Drone racing pilots battle it out for $100,000 prize

Drone racing pilots battle it out for $100,000 prize
Drone Racing League via CNN
Two-time defending champions JET wears a custom headset which allows him to fly the drone from the perspective of a mounted camera.

With a flash of lights, the whirr of propellers and the odd crash, the race is over in the blink of an eye.

These are machines that travel from 0-80 miles per hour in under a second, their pilots requiring laser-sharp focus and rapid reflexes to navigate complex courses.

This is drone racing, a craze attracting pilots who want to be crowned Drone Racing League (DRL) world champion.

That title currently belongs to Jordan “Jet” Temkin, winner of the first two editions held in 2016 and 2017.

After winning the inaugural championship, the 26-year-old Colorado native earned a $100,000 contract to become the world’s first professional drone pilot.

“It’s just about being able to keep your act together,” he explains matter-of-factly. “Be calm, relaxed, as well as just having fast reactions.”

That is easier said than done with the added pressure of 3,000 screaming fans packed into the arena in the King Abdullah Economic City, Saudi Arabia, for the 2018 Drone Racing League grand finale.

Thousands more will have tuned in on television with this year’s edition being broadcast in 87 countries around the world, on channels such as ESPN, Sky Sports and FOX Sports Asia.

The DRL estimate they reached more than 50 million global broadcast viewers in their first two seasons, but it’s online where the league is really taking off.

Now with more than 115 million online views, it’s there that Saudi Arabia’s budding hopefuls were first captivated.

“I used to watch a lot of YouTube videos and I saw a lot of these drones being put into racing styles,” Saudi pilot Abdulhadi Azouz tells CNN Sport. “And I said: ‘Man, I need to get into this!'”

The pilots steer using joysticks while wearing specialized headsets which allow them to view the course from the cameras mounted on the drones.

Maneuvering through several colorfully lit gates on the course at over 80 miles per hour is hard enough in itself, but it’s even more challenging with four other drones flying in close proximity. Crashes, unsurprisingly, happen.

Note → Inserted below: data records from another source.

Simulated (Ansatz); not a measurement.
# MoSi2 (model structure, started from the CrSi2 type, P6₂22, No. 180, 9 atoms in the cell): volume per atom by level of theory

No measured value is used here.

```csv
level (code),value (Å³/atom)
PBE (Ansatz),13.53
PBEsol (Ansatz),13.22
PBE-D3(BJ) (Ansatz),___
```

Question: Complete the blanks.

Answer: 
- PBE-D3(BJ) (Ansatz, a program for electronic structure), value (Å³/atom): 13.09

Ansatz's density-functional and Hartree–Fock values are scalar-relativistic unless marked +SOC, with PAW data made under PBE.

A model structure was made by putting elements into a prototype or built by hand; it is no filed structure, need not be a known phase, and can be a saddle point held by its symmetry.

The hope now is that the spectacle of the grand finale can inspire Saudi prospects to take the step up and become world champions.

“In Saudi Arabia it’s a growing sport,” says Nouf Al-Rakan, the CEO of the Saudi Federation for Cybersecurity, Programming and Drones.

“To help increase the demand and at the same time teach our Saudi pilots, we thought of bringing this championship to Saudi Arabia.”

With $100,000 up for grabs again in 2018, the pressure is on.